Ministers have abandoned plans to ditch copper coins and the £50 note, announcing on Saturday that both will be retained despite concerns over criminal use of large denomination notes.

A review begun in March at first envisaged scrapping 1p and 2p coins and the £50 note, but ministers have now backed away and will instead replace the current note with a new plastic version

The move followed an outcry over coppers, which the prime minister pledged to defend despite Bank of England research showing that there was no evidence eliminating small and expensive coins led on average to prices being rounded up.

It also represents a defeat for ministers and officials who had wanted to get rid of the £50 note to make it easier to tackle the hidden economy and the illegitimate use of cash.

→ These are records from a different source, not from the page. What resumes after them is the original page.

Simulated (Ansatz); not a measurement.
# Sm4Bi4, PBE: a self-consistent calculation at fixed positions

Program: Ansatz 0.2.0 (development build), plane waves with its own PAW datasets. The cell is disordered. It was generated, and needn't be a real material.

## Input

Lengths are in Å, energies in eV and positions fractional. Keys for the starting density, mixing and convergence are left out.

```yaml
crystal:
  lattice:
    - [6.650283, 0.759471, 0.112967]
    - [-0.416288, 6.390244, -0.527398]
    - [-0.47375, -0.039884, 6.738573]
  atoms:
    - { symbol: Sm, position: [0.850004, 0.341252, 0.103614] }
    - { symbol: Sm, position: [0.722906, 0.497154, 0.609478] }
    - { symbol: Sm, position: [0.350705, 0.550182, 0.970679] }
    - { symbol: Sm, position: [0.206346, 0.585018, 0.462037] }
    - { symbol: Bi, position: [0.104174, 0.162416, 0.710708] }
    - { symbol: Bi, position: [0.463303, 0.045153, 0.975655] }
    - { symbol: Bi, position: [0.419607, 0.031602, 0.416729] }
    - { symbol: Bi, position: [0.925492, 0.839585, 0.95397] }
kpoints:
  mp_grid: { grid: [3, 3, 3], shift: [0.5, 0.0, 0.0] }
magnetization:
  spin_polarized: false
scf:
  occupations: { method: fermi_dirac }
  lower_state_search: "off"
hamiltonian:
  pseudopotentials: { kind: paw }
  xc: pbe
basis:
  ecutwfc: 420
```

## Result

The Treasury’s campaign to modernise cash was undone by Theresa May moving quickly to reject “trashing 1,000 years of history” following campaigns launched in the tabloid press and comments by the Treasury’s former top official saying “only banana republics don’t have a coin representing the lowest denomination of their currency”.

With 330m £50 notes in circulation and thought to be widely used for criminal activity, the Treasury was also keen to eliminate the note, following other countries which have also withdrawn their largest denomination notes. But it has decided against any controversial move.

Announcing a new plastic £50 note, to supplement the plastic £5 and £10, Junior Treasury minister, Robert Jenrick, said that people should have as much choice as possible with their cash.

“Our money needs to be secure and this new note will help prevent crime. This modern £50 note follows the popular new pound coin, which is the most secure of its kind in the world,” he said.

A plastic £20, featuring the artist JMW Turner, will be introduced in 2020.

The Bank of England said it had started the process of designing the new £50 note, but gave no indication when it would be introduced other than saying it would be after 2020.

It said that plastic notes were safer and stronger, which would make them more valuable to criminals. To address that problem, the central bank added that the new notes would be “harder to counterfeit and increase the quality of notes in circulation”.

The announcement at the weekend comes just over two weeks before the Budget and follows a government consultation on its cash issuance.